The commission disagreed, saying, “Neither achieving ‘commercial operation’ nor fulfilling ‘critical path schedule milestones’ precludes ISO-NE from terminating a resource’s CSO under” the Tariff.
The RTO said that if it did not perform terminations in advance of the FCA, a resource that is not fulfilling its CSO could obtain one for another year and potentially suppress auction clearing prices and provide the region with phantom megawatts that cannot produce energy.
FERC agreed with the grid operator’s right to manage its capacity resources but departed with it regarding its termination rights. “While the [Tariff] language is ambiguous, we find that under a sensible reading of the provision and as a practical matter, [a Federal Power Act] Section 205 filing is necessary to obtain a ‘commission ruling’ on any aspect of an involuntary termination,” the commission said.
Requiring such approval of involuntary terminations “should not impede the grid operator’s administration of the Forward Capacity Auction,” FERC said.
“Given that the [FCA] takes place in February of each year, the [RTO] usually submits termination filing in October of the prior year, giving the commission enough time to rule on the termination filing before the Forward Capacity Auction is conducted,” the commission said.
Could PJM’s Artificial Island project get any more complicated? Apparently, yes.
A Delaware demand-side group has asked the PJM Board of Managers to again suspend the project because of announcements from Exelon and Public Service Enterprise Group that that they will cancel future capital investments at the two Salem nuclear units they co-own and shut the plants down if New Jersey doesn’t provide them $300 million annually in subsidies to keep the plants open. (See NJ Lawmakers Advance Latest Nuke Subsidy Bills.)
The project was developed to address transmission stability problems at the Hope Creek and Salem nuclear units in southern New Jersey and allow them to operate at full power without a book-size compilation of operating constraints.
PJM’s first competitive solicitation under Order 1000, the Artificial Island project has long been mired in controversy. In June, the RTO announced several cost allocation alternatives that would shift much of the $280 million price tag from Delaware ratepayers to those in New Jersey and Pennsylvania. (See PJM: AI Costs Would Shift to NJ, PA Under New Allocations.)
The Board of Managers had two months earlier restarted the project and ordered the analysis of alternative allocation methods. It also re-awarded the project to LS Power, which was selected when the board approved the project in July 2015. Complaints over mounting costs, scope changes and a cost allocation that Delaware felt was unduly burdensome caused the board to suspend it in August 2016.
But the announcements from Exelon and PSEG in February cast doubt over whether the plants are long for this world. PSEG said it might also cancel spending on the Hope Creek reactor, which shares Artificial Island with the Salem units.

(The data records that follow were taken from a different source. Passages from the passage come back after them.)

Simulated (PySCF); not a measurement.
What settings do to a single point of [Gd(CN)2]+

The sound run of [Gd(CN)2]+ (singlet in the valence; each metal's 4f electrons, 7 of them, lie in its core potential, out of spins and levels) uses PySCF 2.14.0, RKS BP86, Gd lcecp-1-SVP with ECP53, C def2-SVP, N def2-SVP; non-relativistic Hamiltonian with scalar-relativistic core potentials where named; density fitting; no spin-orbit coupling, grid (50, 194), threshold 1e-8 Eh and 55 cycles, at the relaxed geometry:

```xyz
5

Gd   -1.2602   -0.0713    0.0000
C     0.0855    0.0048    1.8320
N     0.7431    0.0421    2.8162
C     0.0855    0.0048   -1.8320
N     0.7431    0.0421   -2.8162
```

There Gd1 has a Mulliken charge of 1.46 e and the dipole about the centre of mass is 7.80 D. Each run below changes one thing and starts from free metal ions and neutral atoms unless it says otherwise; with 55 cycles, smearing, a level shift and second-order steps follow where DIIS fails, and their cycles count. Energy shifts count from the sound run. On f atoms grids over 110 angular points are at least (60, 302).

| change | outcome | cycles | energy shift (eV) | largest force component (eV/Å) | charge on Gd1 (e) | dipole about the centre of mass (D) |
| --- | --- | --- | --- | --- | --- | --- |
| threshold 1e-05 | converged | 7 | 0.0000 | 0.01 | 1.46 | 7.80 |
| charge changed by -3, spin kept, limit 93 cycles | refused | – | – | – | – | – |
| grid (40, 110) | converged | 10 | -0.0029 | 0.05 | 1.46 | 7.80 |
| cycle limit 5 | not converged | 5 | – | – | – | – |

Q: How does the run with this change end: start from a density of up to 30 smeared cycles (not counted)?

“These actions call into question the long-term operational viability of the Salem and Hope Creek plants,” wrote Michael K. Messer, president of the Delaware Energy Users Group, noting that Delaware consumers stand to pay “a significant share” of the project’s cost. “The cost increase is at a level that will severely impair the competitiveness of Delaware businesses. This scenario becomes far worse should the driving reason for the transmission project, Salem and Hope Creek reliability, cease to exist.”
He asked the board to consider whether the project is necessary or if its scope changes if any or all of the plants close and whether the project’s timeline should be delayed “to minimize expenditures until a long-term commitment is established for the Salem and Hope Creek plants.” LS Power’s award has an in-service date of June 1, 2020.
PJM’s Dave Anders, who oversees stakeholder relations, said it’s unclear what the board’s response will be. “At this point, I do not have a sense for when/if there will be a formal response,” he said in an email.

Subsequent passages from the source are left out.